Shifted ReLU (-0.5)

I meant a random scalar that’s broadcast to the entire layer, as opposed to creating random tensors and element wise subtraction.

I’m still unsure I follow. Do you mean to subtract a different value for each layer, or for each training event? Or something else I am not understanding?

Subtract a different value for each layer instead of 0.5 every time. Like this:
y = y.clamp(min=0) - torch.rand(1)/2

If you implement it like that, wouldn’t it use a different value every iteration? I guess you would need to define the value at init.

In any case, subtracting 0.5 was motivated by the fact that ReLU biases activations towards positive values, and results seem to agree that this takes the average activation back to around 0. Using random values between 0 and 0.5 would result in an intermediate situation, right? I don’t see how that should be better. Of course, the ultimate answer is to try things out and see!

Since the mean is 0 and stddev is 1, a large number of inputs would be clustered around 0. As we move towards 1 or -1 there would be fewer and fewer values. Relu brutally chops of ~50% of them. Then we try to offset the rest by 0.5 to compensate the shift in the mean.
But 0.5 is a huge value in this regime of unit normal. Hence a milder shift seemed like a good idea.
Also, wanted to keep the number deliberately random each layer( and as a result each training loop ) to see if the model manages to converge. Well, if it can withstand a dropout, it probably can withstand a random relu shift. Let’s see…
But yes, lot of experiments are required. I’ll try to find time once I reach home.

1 Like

Why do this?

Not exactly sure how a network with train with this… sometimes your weights are positive and sometimes they are negative, based completely on a random number. Dropout works because of the special case of 0 meaning the weight doesn’t contribute at all. In your example the network would somehow have to be sign agnostic, which seems to be outside of what we can represent mathematically.

High weight * positive number = high positive activation
High weight * negative number = high negative activation
These have exact opposite representations in a neural net.

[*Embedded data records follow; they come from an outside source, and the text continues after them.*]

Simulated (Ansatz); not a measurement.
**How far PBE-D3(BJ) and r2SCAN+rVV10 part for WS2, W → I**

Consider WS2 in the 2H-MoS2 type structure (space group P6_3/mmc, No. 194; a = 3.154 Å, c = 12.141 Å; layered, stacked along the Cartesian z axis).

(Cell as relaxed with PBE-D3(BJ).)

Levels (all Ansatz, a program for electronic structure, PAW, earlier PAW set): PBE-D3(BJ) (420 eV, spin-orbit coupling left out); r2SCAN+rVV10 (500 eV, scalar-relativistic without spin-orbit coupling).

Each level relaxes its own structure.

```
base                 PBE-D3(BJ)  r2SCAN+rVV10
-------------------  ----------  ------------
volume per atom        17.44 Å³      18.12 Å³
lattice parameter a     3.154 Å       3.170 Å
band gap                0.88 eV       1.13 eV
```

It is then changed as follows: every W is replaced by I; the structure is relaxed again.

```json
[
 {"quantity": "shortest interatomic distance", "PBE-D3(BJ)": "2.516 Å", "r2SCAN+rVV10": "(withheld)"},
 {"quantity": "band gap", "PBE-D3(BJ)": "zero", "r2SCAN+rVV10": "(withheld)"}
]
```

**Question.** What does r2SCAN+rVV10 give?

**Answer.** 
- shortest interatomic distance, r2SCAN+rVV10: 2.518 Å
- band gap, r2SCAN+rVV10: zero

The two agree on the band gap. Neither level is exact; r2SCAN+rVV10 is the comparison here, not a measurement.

No matter how I look at it I kind of feel like this should be a normal distribution, and we should basically apply batchnorm to get something close.

I was going to comment the same, I don’t understand the intuition of shifting ReLU because if we have a symmetrical distribution with mean 0 and standard deviation 1, after the ReLU we are making all the negatives 0 so the distribution is no longer symmetric and has about half of the values equal to 0. If we then apply a convolution the dot product will “ignore” the places where the activation is 0. If on the other hand we have -0.5 instead of 0 all these values will have an identical contribution to the dot product and I’m not sure if that is desirable.

Try it and see! :slight_smile:

1 Like

An array that started with mean 0 and got relu’d doesn’t have mean 0.5. It would, if you just deleted the negative values, but since you clamp them all to 0, you pull the mean towards 0. A quick experiment indicates the mean in this case is 0.4. I doubt that 0.1 difference is gonna change our results much, but based on the logic of correcting the mean to 0, it looks like -0.4 might make a little more sense than -0.5.

looks like you are looking for torch.nn.SELU

Hmm, I’m not sure I follow. As far as I can tell, SELU is sort of a fancier leaky ReLU. My point was just that if you want to restore the mean to 0 after applying a vanilla ReLU, ala Jeremy’s suggestion, I think -0.4 might work a little better than -0.5. But I’m probably missing something :grinning:

We do generally use 0.4 in the course :slight_smile:

1 Like